Before we continue, a few notes.

Assumptions

  • No special pricing programs (beta, etc)
  • Linux operating system, no OS premium
  • Charts are based on price per hour costs (i.e. no reserved instances)
  • Standard packages only considered (i.e. no high memory, etc)
  • Where not otherwise specified, the number of virtual cores is assumed to equal available compute units

Objections & Responses

  • This isn’t an apples to apples comparison“: This is true. The providers do not make that possible.
  • These are list prices – many customers don’t pay list prices“: This is also true. Many customers do, however. But in general, take this for what it’s worth as an evaluation of posted list prices.
  • This does not take bandwidth and other costs into account“: Correct, this analysis is server only – no bandwidth or storage costs are included. Those will be examined in a future update.
  • This survey doesn’t include [provider X]“: The link to the dataset is below. You are encouraged to fork it.

With the above in mind, one last general statement. This analysis is intended to explore in more detail differentiations in pricing characteristics from provider to provider. Because none of the providers offer exactly the same packages, because most providers have other pricing and product packages available, and because list prices can be negotiated, this research is not intended to serve as a hard basis for cost planning. It is, rather, an attempt to discern where vendors are being aggressive with pricing, and how they differ from one another in these areas.
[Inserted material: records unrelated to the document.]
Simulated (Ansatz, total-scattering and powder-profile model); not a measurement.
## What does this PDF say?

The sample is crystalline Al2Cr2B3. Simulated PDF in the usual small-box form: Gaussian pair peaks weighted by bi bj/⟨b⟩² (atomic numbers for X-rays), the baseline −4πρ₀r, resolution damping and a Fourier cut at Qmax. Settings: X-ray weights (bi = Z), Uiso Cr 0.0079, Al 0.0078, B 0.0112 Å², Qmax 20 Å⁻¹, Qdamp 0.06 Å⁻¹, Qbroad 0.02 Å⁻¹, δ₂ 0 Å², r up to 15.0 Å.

Specifically what we’re looking for in the charts is slope. The steeper the slope, the more quickly functionality is going up relative to price, or in layman’s terms, the more you get for your money.

With that, here is the cost of disk space relative to the price per hour.

In general, disk space is cheap in the cloud. According to our numbers, the average cost for one gigabyte of disk space in the cloud per month for all providers is $0.73. IBM had the most expensive average cost at $1.47, with Google the cheapest at $0.25. Our graph confirms this, with Google narrowly edging out Amazon for the steepest trajectory, and therefore the most aggressive pricing for disk space. The close mirroring of the Amazon and Google results, not to mention their separation from the other providers, also suggests that Google’s clear target with the Google Compute Engine is Amazon.

Next, we have a chart examining memory relative to hourly costs.

Here, we see far more pricing consistency amongst the providers. Amazon, Google, Joyent, HP and Microsoft are all tightly grouped in their memory pricing, with Rackspace showing variation and IBM’s cloud commanding a premium on a per gigabyte of memory basis. For those wondering why Joyent’s trajectory extends further, it’s because their standard offering list includes the highest available RAM package at 64 GB.

Lastly, we have an examination of computing units. As mentioned above, because some providers differentiate between cores and computing units, we have approximated the available computing units per provider package as accurately as possible by either using the appropriate computing unit multiple or assuming that the number of cores correctly reflects the total available computing unit count. Corrections to this data are welcome.

In general, this chart again illustrates the centrality of Amazon as a target for other providers. Microsoft’s price per computing unit very closely mirrors Amazon’s, while Google’s pricing is even more aggressive, presumably as part of their recruitment strategy. Joyent, meanwhile, is the least aggressive of the providers when it comes to computing unit pricing, which likely is a function of their automatic CPU bursting feature. HP, IBM and Rackspace, meanwhile, are neither aggressive nor conservative with their cost per computing unit. This may be a function of their respective audiences, which tend to be more enterprise-focused and therefore somewhat less price sensitive.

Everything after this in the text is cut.